“O Timothy! Guard what was committed to your trust, avoiding the profane and idle babblings and contradictions of what is falsely called knowledge–” (1 Timothy 6:20).
In the business world, a person who holds a “fiduciary duty” is someone who is responsible to act in the best interests of another. Much like Timothy was instructed to guard what had been committed to his trust, God’s people have also been entrusted with a responsibility to represent the best interests of the God who has given us all we possess.
Consider the emphasis on personal responsibility here in the penultimate verse of 1 Timothy…
“…protect what has been entrusted to you” (NET).
“…guard what God has placed in your care!” (CEV).
“…Keep safe what has been entrusted to you” (CJB).

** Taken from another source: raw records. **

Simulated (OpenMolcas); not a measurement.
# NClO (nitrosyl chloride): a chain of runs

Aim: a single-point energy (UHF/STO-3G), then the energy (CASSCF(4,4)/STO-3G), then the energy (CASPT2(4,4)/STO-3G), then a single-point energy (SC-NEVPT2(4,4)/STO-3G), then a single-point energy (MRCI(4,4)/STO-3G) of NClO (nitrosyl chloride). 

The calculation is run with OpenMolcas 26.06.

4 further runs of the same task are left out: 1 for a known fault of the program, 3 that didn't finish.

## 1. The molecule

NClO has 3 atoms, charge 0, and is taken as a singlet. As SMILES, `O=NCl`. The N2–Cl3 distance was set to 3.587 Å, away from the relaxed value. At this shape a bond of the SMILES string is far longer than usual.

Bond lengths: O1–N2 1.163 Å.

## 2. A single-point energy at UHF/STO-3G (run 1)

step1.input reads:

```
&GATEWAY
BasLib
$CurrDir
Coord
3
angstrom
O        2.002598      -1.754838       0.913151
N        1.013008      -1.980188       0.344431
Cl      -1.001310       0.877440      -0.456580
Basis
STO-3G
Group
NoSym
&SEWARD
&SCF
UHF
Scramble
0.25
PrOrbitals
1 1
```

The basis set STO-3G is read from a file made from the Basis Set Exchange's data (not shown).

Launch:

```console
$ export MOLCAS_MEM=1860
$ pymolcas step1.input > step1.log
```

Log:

This should prompt us to ask an important question: what has God entrusted to our care? Some obvious answers to that question might include things like time, money, and/or material possessions. The way we use those resources can often tell a lot about our internal priorities. However, there may be other things that are entrusted to our care that are not so obvious.
For instance, there are intangible assets that include our talents, skills, gifts, and abilities. The New Testament book of 1 Peter touches upon our responsibility to use these assets in a God-honoring manner: “Each one should use whatever gift he has received to serve others, faithfully administering God’s grace in its various forms” (1 Peter 4:10 NIV).
Other examples might include a spouse, a child, a student, a friend, or others who have been entrusted to us. If we view those relationships as investments for eternity, we will be certain to guard them appropriately. While it is true that there are some who may not permit us to invest in their lives, that should not dissuade us from at least attempting to do so.
Thus, this passage should serve to awaken our sense of responsibility. It should also bring Jesus’ Parable of the Talents to our remembrance. That parable relates the account of a servant who was entrusted with a valuable asset but failed to invest it properly. That asset was then taken from him and given to someone who could be trusted to manage it appropriately (see Matthew 25:14-30).
This brings us to Jesus’ closing message from that parable, a conclusion that is both encouraging and sobering…
“…to everyone who has, more will be given, and he will have abundance; but from him who does not have, even what he has will be taken away” (Matthew 25:29).